Turkey attack overshadows Clinton's last day

Turkey attack overshadows Clinton's last day

WASHINGTON - Agence France-Presse
Turkey attack overshadows Clintons last day

Secretary of State Hillary Rodham Clinton smiles before speaking on American leadership at the Council on Foreign Relations in Washington, Thursday, Jan. 31, 2013. AP photo

Secretary of State Hillary Clinton bade farewell to her staff Friday on her final day as America's top diplomat that was marred by the latest in a series of attacks on US missions.

Between walking around the sprawling State Department to say her goodbyes, Clinton also found herself on the phone again with a foreign leader -- this time because the US embassy in Ankara had come under attack.

It was a phone call that has become all too familiar in recent months, especially since the September attack on the outpost in Benghazi, eastern Libya, in which the ambassador, Chris Stevens, and three other Americans died.

"I am very proud of the work we have done together," Clinton, 65, told hundreds of cheering staff as she prepared to leave, having tendered her letter of resignation to President Barack Obama.

"Of course, we live in very complex and even dangerous times, as we saw again just today at our embassy in Ankara, where we were attacked and lost one of our foreign service nationals, and others injured.

"I know that the world we are trying to help bring into being in the 21st century will have many difficult days," Clinton said.

But the former first lady and New York senator said she was "more optimistic today than I was when I stood here four years ago" because of the department's work to help ensure "peace, progress and prosperity" around the world.

US officials said they are probing what happened in Ankara, when a bomber wearing a suicide vest blew himself up at the first checkpoint on the perimeter of the embassy compound, killing a local Turkish security guard.

The bombing once again exposes the vulnerability of the army of 70,000 US diplomats -- many of whom operate in the world's hotspots -- an issue set to be one of the top priorities for incoming secretary of state John Kerry.

Kerry, who was to be sworn in at a private ceremony by Justice Elena Kagan later Friday, told the Boston Globe that he would begin working on diplomatic protection when he starts at 9:00 am (1300 GMT) Monday.

"There are certain things I intend to issue instructions on the minute I come in," Kerry told the leading daily paper in his home state of Massachusetts, where he served as a senator for 28 years.

"I won't go into the details, but Benghazi, embassy security, issues regarding some of the analysis that I want to track with respect to Iran, with respect to Syria. Trouble spots." Kerry also pointed to a "major meeting on Syria in the next few days," although it was not immediately clear whether he was just referring to talks being held at the Munich Security Conference.

Clinton won't return to politics
"I hearby resign as 67th secretary of state," Clinton told Obama in her letter of resignation, adding she was "proud of what we have accomplished together on behalf of the American people and in pursuit of our interests and values." She steps down with record popularity ratings of around 65 percent, and amid intense speculation that she could launch a second bid to be the nation's first woman president in the 2016 elections.

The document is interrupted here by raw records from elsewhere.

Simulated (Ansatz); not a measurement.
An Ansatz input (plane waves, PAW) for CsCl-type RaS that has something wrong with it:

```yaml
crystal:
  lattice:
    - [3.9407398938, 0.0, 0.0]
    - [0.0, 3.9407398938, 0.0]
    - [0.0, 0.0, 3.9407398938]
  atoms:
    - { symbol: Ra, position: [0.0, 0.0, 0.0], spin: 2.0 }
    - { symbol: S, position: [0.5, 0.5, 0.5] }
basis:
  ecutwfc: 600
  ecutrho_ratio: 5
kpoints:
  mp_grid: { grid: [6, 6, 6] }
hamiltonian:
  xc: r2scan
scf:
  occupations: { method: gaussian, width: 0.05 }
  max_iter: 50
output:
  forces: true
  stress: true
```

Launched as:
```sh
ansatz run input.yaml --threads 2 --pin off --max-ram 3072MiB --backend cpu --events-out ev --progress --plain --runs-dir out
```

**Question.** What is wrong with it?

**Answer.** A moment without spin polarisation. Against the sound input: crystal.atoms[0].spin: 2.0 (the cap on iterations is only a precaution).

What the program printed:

But so far Clinton has said she doesn't see herself returning to politics, saying instead she wants to work on advocacy and philanthropy and continue "the cause of my life," furthering the rights of women and girls.

Political analysts however say she could be the Democratic Party's best hope in four more years, and she would have good odds of breaking through that last glass ceiling.

"She is (a) more admired, less polarizing figure than she was in 2008," Democratic strategist Geoff Garin told National Public Radio.

"The political prospects are really quite good, and better than they were when she last ran for president." Kerry meanwhile revealed he would make his first foreign trip in February, but said he had no plans to beat Clinton's record of visiting 112 countries.

He also said Obama had asked him to replace Clinton a full week before US ambassador to the United Nations, Susan Rice, pulled out of the race.

Rice, who had been thought to be Obama's first choice for the post, had come under Republican fire for comments she made during the Benghazi maelstrom.